On July 31st, 2019, a microburst impacted parts of downtown Boston MA as well as nearby Logan Airport, bringing winds in excess of 70 mph to a very highly populated area. Microbursts are fairly normal events, though it is rare (simply due to pure probability) to have one pass over the downtown part of a major city. With that in mind, this is a good time to take a look at microbursts and the science behind them, as well as what made conditions so favorable for microbursts in New England on July 31st (there were at least two more that afternoon farther north in parts of Maine). With a better understanding of what causes these damaging winds, we can be better prepared to predict when they might happen.

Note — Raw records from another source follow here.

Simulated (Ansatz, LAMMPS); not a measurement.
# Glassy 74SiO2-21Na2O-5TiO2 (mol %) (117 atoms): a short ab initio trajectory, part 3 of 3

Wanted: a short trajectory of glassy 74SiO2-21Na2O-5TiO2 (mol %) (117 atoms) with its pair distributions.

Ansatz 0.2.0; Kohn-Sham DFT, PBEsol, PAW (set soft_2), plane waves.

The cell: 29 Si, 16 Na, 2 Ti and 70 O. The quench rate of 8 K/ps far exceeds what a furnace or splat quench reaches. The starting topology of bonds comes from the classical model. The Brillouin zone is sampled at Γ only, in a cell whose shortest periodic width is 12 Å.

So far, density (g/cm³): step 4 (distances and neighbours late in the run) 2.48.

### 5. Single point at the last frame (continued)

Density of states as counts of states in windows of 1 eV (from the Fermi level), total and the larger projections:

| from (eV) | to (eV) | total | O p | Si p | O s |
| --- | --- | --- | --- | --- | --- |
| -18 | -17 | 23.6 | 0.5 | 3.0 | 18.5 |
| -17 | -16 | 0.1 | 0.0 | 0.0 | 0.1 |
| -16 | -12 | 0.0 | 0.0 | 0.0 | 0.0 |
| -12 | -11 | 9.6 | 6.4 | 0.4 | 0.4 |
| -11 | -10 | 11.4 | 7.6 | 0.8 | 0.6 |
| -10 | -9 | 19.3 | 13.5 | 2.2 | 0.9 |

The overall setup going into the severe weather event across the East Coast more broadly on Wednesday is very typical of this time of year along the East Coast. A low pressure system way to the north in Hudson Bay dragged a shortwave trough (shown on the 500mb vorticity map above) and attendant surface cold front east through a warm and humid airmass provided by the Bermuda High. Map via weathermodels.com.
This is a loop of visible satellite imagery from a few hours before the thunderstorms that would go on to impact Boston developed. Note the lack of cloud cover over Boston and the surrounding areas. The strong July sun heated up the lower atmosphere unimpeded by clouds, which enabled the temperature at Logan Airport in Boston to rise to 94F before the storms arrived. The very warm temps are important to setting the stage for the microburst for two reasons. First, warmer air near the surface is more prone to rising rapidly upwards if it is ingested by an approaching storm (read more about convective instability here). Second, warmer air can hold more moisture. The amount of moisture in the air near Boston didn’t change much during the first part of the day, but as the air’s capacity to hold moisture increased, its relative humidity (how ‘full’ of moisture a given air parcel is) decreased. Before the storms arrived, the relative humidity in Boston was down to 37% which meant that the air near the ground was ready to absorb lots more moisture.
The moisture arrived around 3 PM as thunderstorms began developing along the a weak boundary shown in the radar loop above. The thunderstorms produced no shortage of raindrops due to the moisture-laden airmass just above the surface. That’s the process that began the chain reaction which eventually led to the microburst.
Here’s a look at that process from a schematic perspective. The developing stage is shown in the radar loop above. Warm/moist air rises, it accelerates upwards due to the density difference between warm/moist air and the relatively cooler/drier environment, and the moisture in the rising air condenses into raindrops. Eventually, those raindrops get too heavy to be supported by the updraft and they start to make their way towards the ground. This is where they encounter that area of relatively dry air (with the low relative humidity indicating that there’s plenty of room for more water). The raindrops then start evaporating to ‘fill’ the dry air’s empty water vapor capacity. This evaporation results in cooling, and thus the air in/below the storm becomes colder. Cold air is less dense than warm air, so the cold air then heads for the ground. As the blob of evaporationally cooled air crashes into the ground, it spreads out, resulting in very strong winds.
This process was visible over Boston on radar imagery just after 3:45 PM. The map above displays winds detected blowing towards the radar, located south of Boston, in green and winds blowing away from the radar in red. You can see that there was a strong signal of diverging winds (winds blowing in opposite directions) just south of Boston, with the city itself positioned in the region of strongest southerly/southwesterly winds. Strong northerly winds are visible just north of the suburb of Milton MA.
Some of the videos shared on twitter of the event were pretty amazing.
— Brian Michael (@Brian_Mic) July 31, 2019
The weather station at Logan Airport reported a gust to 74 mph as the storm went through. Microbursts can produce some pretty intense wind!